“The ladle should not face the door when you are pouring the milk“, Lkhama advised us before continuing with “giving away good luck” as the reason why. Lkhama was in the middle of teaching us how to make Mongolian tea, the traditional kind that has been a part of nomadic Mongolian culture for centuries.
For the Mongolian nomads, this tea is equivalent to water. They drink it throughout the day, replacing water. From the morning until nighttime, as breakfast and during summer, like meals.
“It gives a lot of energy,” Lkhama told us before stirring the pot. Moreover, it was beautiful to watch. Having prepared it most of her life (starting from the age of 7 – which is typical for girls who are born in nomadic Mongolian culture who begins work at the age of 5 by milking small herd animals such as sheep and goat), Lkhama has mastered the art of Mongolian tea tradition, from the making to the serving.
How To Make Traditional Mongolian Tea
The traditional way of preparing the tea is to use the stove inside the Ger that burns wood and cow dunks to sterilize the air, which supposedly smells nice. Firstly, she poured a bucket of water into the pot gathered from the well that was a bit far off from the national park. The water was kept in the bin and can be used for many purposes. This time it was for tea making. Lkhama proceeded to put a teabag into the boiled water and let it simmer for five minutes. She then added a big pot of fresh cow milk which she milked from the cows her family-owned earlier that day.
She added one teaspoon of salt and took out the teabag a couple of minutes later. Then came the spiritual part of the tea making. Lkhama took a medium-sized spoon and scooped the milk from the stove before pouring it back onto it from high up. She claimed the higher we go before running the milk back into the furnace, the creamier; therefore, the more delicious the tea will be. It reminded me of the traditional way of making the Tarik. Traditionally we are supposed to do it (the scooping and pouring back the milk) 108 times. “Make the mind and body relax“, claimed Lkhama.
A meditative moment in the kitchen. A cross-cultural thread for us who finds cooking relaxing, myself included. The last thing to add to the pot? A big chunk of homemade butter.

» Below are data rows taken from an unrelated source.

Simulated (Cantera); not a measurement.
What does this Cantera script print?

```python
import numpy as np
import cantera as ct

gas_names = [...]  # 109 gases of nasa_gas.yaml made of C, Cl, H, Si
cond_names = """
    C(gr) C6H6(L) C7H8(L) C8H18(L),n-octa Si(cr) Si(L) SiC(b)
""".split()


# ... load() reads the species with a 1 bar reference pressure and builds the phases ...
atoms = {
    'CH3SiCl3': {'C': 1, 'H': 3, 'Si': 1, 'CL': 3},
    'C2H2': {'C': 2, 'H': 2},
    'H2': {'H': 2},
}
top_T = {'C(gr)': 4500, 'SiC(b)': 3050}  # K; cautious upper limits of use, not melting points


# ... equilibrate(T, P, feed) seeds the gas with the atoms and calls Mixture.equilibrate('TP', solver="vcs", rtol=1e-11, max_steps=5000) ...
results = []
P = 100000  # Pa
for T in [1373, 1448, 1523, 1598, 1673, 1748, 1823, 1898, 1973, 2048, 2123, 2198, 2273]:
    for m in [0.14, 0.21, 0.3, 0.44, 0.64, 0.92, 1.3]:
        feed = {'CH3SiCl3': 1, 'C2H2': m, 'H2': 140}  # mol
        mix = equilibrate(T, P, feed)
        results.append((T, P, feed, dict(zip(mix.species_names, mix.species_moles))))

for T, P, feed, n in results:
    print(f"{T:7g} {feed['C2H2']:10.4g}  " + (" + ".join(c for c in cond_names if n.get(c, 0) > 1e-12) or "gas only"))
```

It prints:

A few stirs later, Lkhama turned off the stove and poured the freshly made tea into a thermos to keep the tea hot as long as possible (the weather in Mongolian can dip to minus 30 degrees).
Mongolian Tea Tradition
Lahkma placed the thermos on the dining table in the middle of the Ger before pouring it into the tea bowls that looked very similar to the Japanese matcha bowls.
The first bowl is always for her husband, the head of the house. Even if he is not around today, she still poured it for him and placed it separately. Then she proceeds to share the tea around the table. The custom is to pass the bowl with two hands and receive it with two hands, again similar to the Japanese tea ceremony.
“We show respect to the tea,” Lahkma told us.
And for the same reason, even though Mongolian nomads sometimes have an outdoor summer kitchen, they always make the tea inside the Ger.
Suutei Tsa – Mongolian Traditional Tea
The Mongolians like their tea hot, making sense since the temperature regularly dips down to minus 30 degrees. So they sip it slowly, like a broth and start to feel the nourishment from the richness of the milk and the love and care shown during the preparation.
The tea tradition has been so embedded into the Mongolian nomad culture that they have it all year long – Lkhama herself makes at least three fresh batches of this tea every day, repeating the 108 pouring process each time she makes Suutei Tsa. She said I must drink it every two hours before adding, “otherwise, I will get a headache“.
The tea can be drunk by itself, but usually, for breakfast or snack time, it’s accompanied by fried dough, dried curd, butter and fried butter (a fried mixture of flour, sugar and butter) – any or all of them dipped into the tea bowl itself. It’s a breakfast loved by the locals, both children and adults.
Meanwhile, for lunch or dinner, it’s common to add rice or meat jerky into the tea. And during winter, the same tea is turned into a stew by adding meat dumpling, a bit of pepper and salt into it – again to be eaten as a meal. “Weather not good. Drink dumpling tea,” she advised.
I must say, even though I am plenty familiar with tea culture, I can’t wait to try my first sip of buttery jerky tea. I bet it’ll be delicious!